Across the convenience sector beer and cider suppliers increasingly compete with one another for prime in-store locations, with seemingly conflicting messages. Therefore, emphasis is on the retailer to understand their shoppers’ needs and expectations, writes HIM’s Matt Smith.

As the experts in shopper behaviour, HIM spoke to more than 1,000 beer and cider shoppers and retailers as part of a deep dive into the category. The data suggests that the percentage of alcohol drinkers within the convenience base is declining, with younger and older generations least likely to consume. As a result, retailers need to figure out solutions that offset these declines.
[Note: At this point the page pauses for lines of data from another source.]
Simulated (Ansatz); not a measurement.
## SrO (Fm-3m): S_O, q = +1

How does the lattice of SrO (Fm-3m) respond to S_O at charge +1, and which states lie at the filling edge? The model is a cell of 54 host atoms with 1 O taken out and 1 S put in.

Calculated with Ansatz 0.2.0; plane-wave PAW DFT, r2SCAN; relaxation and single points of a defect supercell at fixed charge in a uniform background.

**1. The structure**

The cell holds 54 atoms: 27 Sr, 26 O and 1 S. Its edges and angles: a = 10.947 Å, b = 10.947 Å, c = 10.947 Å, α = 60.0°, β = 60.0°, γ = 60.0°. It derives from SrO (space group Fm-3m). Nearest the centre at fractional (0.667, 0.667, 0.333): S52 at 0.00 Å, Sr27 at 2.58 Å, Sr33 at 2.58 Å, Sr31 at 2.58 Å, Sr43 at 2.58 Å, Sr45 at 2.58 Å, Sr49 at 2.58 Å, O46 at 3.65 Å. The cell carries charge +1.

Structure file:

One way to do this is to place your beer and cider in the chiller. Shoppers prefer to purchase products cold. They also expect to find beer and cider products located in the chiller, more than any other category including soft drinks, and retailers need to consider this when allocating space in-store. If retailers fail to range in the chiller then they risk losing sales.

Ensure your range is suitable for your target customer, as beer and cider shoppers are very particular about what brands they purchase. Cider shoppers, in particular, are very brand loyal, with more than a third switching out of the category or leaving the store without buying if their preferred brand is unavailable.

Retailers should focus on everyday events to drive engagement with shoppers. It is unlikely, for instance, that shoppers will visit a convenience store to do their main Christmas shop unless it’s a distress mission. However, everyday events such as summer BBQs, family nights in and sports events fit perfectly with a c-store’s offering, so drive engagement with promotional mechanics, in-store signage and activity on social media.

If retailers can bundle categories together to create an occasion-based solution (eg beer, crisps and dip) then shoppers will be more inclined to purchase items outside of their traditional pattern.
Everyday events are a great way to drive engagement, and the use of cross-category promotions can play a key role in driving impulsivity and increasing spend. Ultimately, it’s about driving interest in-store, satisfying shoppers and becoming a point of difference.